Women and Politics

A blog from WCF about the state of women and politics

Women Need an Establishment of Their Own

Have you ever wondered why women’s political progress has stagnated? Why in the year 2010 we only have 17 women serving in the U.S. Senate?

While there are many factors behind the continuing gender gap, yesterday’s primary elections reveal one of the biggest problems: Our current political structure repeatedly prevents women candidates from succeeding.

Already this year, we have seen too many talented female candidates be ignored, cast off, and even attacked by their own party. (Read: Dede Scozzafava, Colleen Hanabusa). But WCF’s endorsed candidates forge ahead anyway—determined to overcome the odds stacked against them by the political establishment.

Secretary Jennifer Brunner’s run for U.S. Senate provides a classic example of the political system failing a strong woman.

We watched as she boldly defied the establishment—who told her to drop out, give up, and bow down. Brunner ran a tenacious grassroots campaign across Ohio and earned 44% of the vote last night.

She fought the full weight of the Democratic establishment and showed that courage and conviction can be a formidable opponent to money and influence. However, she will be sorely missed in the U.S. Senate, and Ohio still hasn’t seen its first female Senator.

Much like Brunner, U.S. Senate candidate from North Carolina, Secretary Elaine Marshall, was outspent and underestimated in her primary. However, I’m proud to say that Marshall was the top vote-getter yesterday,  garnering 38% of the vote. This tough candidate is ready to tackle the runoff election in June—and WCF will be behind her every step of the way.

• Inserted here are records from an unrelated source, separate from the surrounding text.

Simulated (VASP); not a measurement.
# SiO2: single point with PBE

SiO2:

We will also firmly stand with our candidates who won their primaries last night, and will continue onto the November elections:

Patsy Keever, North Carolina House of Representatives, District 115
Rep. Marcia Fudge, U.S. House of Representatives, District 11
Rep. Betty Sutton, U.S. Representatives, District 13

Also continuing to the general elections, running unopposed yesterday, are:

Commissioner Paula Brooks, U.S. House of Representatives, District 12
Rep. Mary Jo Kilroy, U.S. House of Representatives, District 15

We are saddened to report losses for the following candidates, and we encourage them to run again at the earliest possible opportunity. We all need these women in government:

Tamela Lee, Ohio State Senate, District 27
Rosemary Palmer, Ohio State House of Representatives, District 16

In addition to all these great WCF candidates, Jennifer Brunner and Elaine Marshall especially provide shining examples of why WCF exists—to support women who make the decision to run for office—despite the odds, and even when the system gets in their way.

WCF is here to help clear the path, chop through the weeds, and guide talented women through their candidacy—women who exceed expectations at every turn, forge their own path through the political wilderness, and light the way for those who follow.

To ensure the elimination of our political gender gap, WCF continues to use a different political paradigm for women candidates—one that rewards leadership and courage, and does not bow to the conventional model that stagnates women’s political progress. A league of our own, you could say.

I hope anyone who believes in the need for women’s political equality will stand together in 2010 and beyond to build a new political system that works for women—not against them.